Now that J.K. Rowling’s last major addition to the Harry Potter experience, the Pottermore site, is about to go live, people are starting to get excited about the series all over again. The Pottermore Beta is ongoing, but things have advanced to the point where the eBooks are finally available and launch is expected some time in April. Kindle owners can now pick up the series right through the Kindle Store’s product listing, or by going directly to the Pottermore shop.
Oddly enough, the way Rowling has insisted on keeping control of her work entirely in the hands of her own site has caused Amazon some issues already. They have clearly made an effort to accommodate in order to get Kindle customers easy access to the collection, to the point of linking potential customers off-site to the Pottermore store, but launch did not go as smoothly as anticipated. For the first several hours after Harry Potter came to the Kindle, any number of popular selections were completely unavailable for purchase.
Anybody looking to get their own copy of the newer children’s book series, The Hunger Games, on Tuesday morning was presented with a large green button claiming that “This title is not available for customers from: United States” where the Buy button would normally have been. Presumably this only affected US readers, but I was unable to confirm either way before the problem was resolved early that afternoon.
There is always some chance of error when attempting to integrate services between different major projects like this. That is especially true in the case of something as complex as Amazon.com and the Kindle Store. It is strange to think of Amazon having trouble with anything as trivial as accommodating the number of Harry Potter fans who wanted to read their favorite books on the Kindle for the first time, but sometimes the problem is a bit more complex than dealing with heavy loads.
For the future, this has a few implications. If more major authors follow in Rowling’s footsteps, which seems unlikely but will always be an option, the staff at Amazon now have slightly more experience with integration and a good idea of some of the likely bugs that go along with it. This means that such business relationships will almost certainly go a bit more smoothly.
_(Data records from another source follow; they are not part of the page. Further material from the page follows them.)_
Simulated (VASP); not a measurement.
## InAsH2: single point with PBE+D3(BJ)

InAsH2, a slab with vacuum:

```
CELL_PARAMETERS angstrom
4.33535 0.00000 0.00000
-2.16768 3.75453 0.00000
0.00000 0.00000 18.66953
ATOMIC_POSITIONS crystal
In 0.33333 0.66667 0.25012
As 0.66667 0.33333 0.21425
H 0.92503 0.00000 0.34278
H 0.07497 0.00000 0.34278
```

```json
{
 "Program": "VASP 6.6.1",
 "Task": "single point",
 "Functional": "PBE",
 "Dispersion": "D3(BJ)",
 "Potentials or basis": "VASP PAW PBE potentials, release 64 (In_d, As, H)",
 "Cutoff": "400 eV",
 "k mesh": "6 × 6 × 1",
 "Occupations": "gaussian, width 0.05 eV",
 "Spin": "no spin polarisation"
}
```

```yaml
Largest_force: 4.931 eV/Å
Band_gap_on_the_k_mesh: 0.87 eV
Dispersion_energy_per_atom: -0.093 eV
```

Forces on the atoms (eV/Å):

It also might emphasize for people how important it is to always have multiple sales avenues. While Amazon’s service is second to none when it comes to self-publishers and readers, there is always a chance for error when dealing with a single source. Some authors choose, quite profitably, to go with the KDP Select option and increase their earnings through book lending. For those who aren’t going that way, it might be useful to maintain a secondary personal store just in case a glitch like this occurs.
There are a lot of Kindle owners out there, many of whom would be willing to check author sites if the Kindle Store was offline. A lost sale is a lost sale, even if you’re talking about just a few hours of outage.